United Kingdom Joseph Havlat (piano): Kings Place, London, 27.3.2023. (JC)
Hans Abrahamsen – 10 Studies
Robert Schumann – Geistervariationen, WoO 24
Michael Finnissy – RS Geistervariationen; selection from Gershwin arrangements: They’re writing songs of love, but not for me; Embraceable you
Ives – Songs without (good) words
Debussy – selection from Préludes, livre 1: Des pas sur la neige; Minstrels; La cathédrale engloutie; Les collines d’Anacapri
Respighi – selection from Ancient Airs and Dances, P 114: Siciliana-Andantino; Balletto detto ‘Il conte Orlando’; Italiana-Andantino; Campanae parisienses & Aria; Bergamasca
Kirckman Concert Society Young Artist Joseph Havlat’s curiously curated concert was a hit and miss for me. In a programme that centres around Danish composer Hans Abrahamsen’s 10 Studies, Havlat claimed in his detailed and intricate programme notes to complement the different ‘thematic threads’ of the 10 Studies with ‘what, by necessity, must be a small glimpse at the piano’s history of repertoire’. While the programming was innovative, linking together lesser-known musical compositions by way of seamless transitions as well as highlighting the difference in style within the Abrahamsen Studies, the playing was at times too eclectic to discern the musical identity of the pieces chosen to complement the centrepiece of the recital programme.

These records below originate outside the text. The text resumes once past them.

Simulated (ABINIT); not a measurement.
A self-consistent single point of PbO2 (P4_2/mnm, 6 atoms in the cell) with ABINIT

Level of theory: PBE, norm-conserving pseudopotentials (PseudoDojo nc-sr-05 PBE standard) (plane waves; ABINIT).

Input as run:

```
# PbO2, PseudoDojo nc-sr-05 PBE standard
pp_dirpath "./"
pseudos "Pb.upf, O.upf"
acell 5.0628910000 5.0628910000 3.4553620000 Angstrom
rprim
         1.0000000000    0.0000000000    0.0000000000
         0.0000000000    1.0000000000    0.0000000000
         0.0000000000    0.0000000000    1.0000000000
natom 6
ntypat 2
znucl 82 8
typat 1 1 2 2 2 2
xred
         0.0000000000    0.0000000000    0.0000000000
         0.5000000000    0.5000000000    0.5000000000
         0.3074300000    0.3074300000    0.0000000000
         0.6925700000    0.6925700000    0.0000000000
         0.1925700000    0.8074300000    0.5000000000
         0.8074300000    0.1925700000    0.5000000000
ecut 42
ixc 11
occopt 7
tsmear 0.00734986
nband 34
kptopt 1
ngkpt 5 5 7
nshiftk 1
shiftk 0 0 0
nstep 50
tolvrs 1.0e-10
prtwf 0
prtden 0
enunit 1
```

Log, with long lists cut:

The 10 Abrahamsen Studies, which according to the composer himself ‘can be seen as studies of the piano’s character or soul’, are separated into four groups across the recital, according to the language of their titles, which also reflect the musical language they were written in. The Studies, which are the raison d’etre of the entire programme, were also the highlight of the evening. Havlat paid extreme attention to the sounds he created, unafraid to play extreme pianissimos and always insisting that the audience should, as he does, listen to the aftermath of the sounds he conjured from the piano. It made for a different experience in listening to music, one in which we are aware of ourselves listening to sounds; interestingly, Havlat noted that in the first four studies, the modern grand piano ‘remembers its romantic age … but seen from our time, as a kind of psychoanalysis’. There certainly was a sense of distance from the illusion created by the Romantics whilst still retaining their language. Schumann’s Geistervariationen — his last completed work — seemed to grow out of the sound world of the Abrahamsen, a fascinating phenomenon, but unfortunately here Havlat’s playing seemed to remain at the objective distance inherited from the music of Abrahamsen, and the musical meaning in the Schumann faltered.
The shift from Schumann to Finnissy’s RS Geistervariationen, and then using Finnissy’s arrangements of Gershwin songs to pivot towards the American identity embodied by the next group of three of Abrahamsen’s Studies revealed the Havlat’s creativity as a curator. Havlat’s virtuosic performance of Abrahamsen’s Boogie-Woogie study showed the razor-sharp accuracy of his playing; his virtuosity captured the mood of Abrahamsen’s Studies.
The second half of the recital brought us closer to the Mediterranean, to France and Italy. Linking the French Studies — Rivière d’oubli and Cascades — with four of Debussy’s Preludes from Book I of his Préludes revealed a shift of focus towards the piano’s sound colours, the range of which Havlat explored masterfully with his acute sensitivity to the diminutive decibels that could be produced by the piano. Nevertheless, the liberties Havlat took regarding rhythmic rigour in Debussy’s Preludes detracted from their aesthetic beauty, leading the compositions to sound somewhat disembodied and lacking in structure.
The Respighi airs and dances — some of which have gone through multiple layers of transcription, the most recent being Havlat’s own arrangement — were delightful and would have been a wonderful way to end the concert on a positive note, but Havlat was not content with that: he chose to round off the concert with Abrahamsen’s last Study which, with its use of silence and fragmentation, acts as an epilogue of uncertainty and almost unease.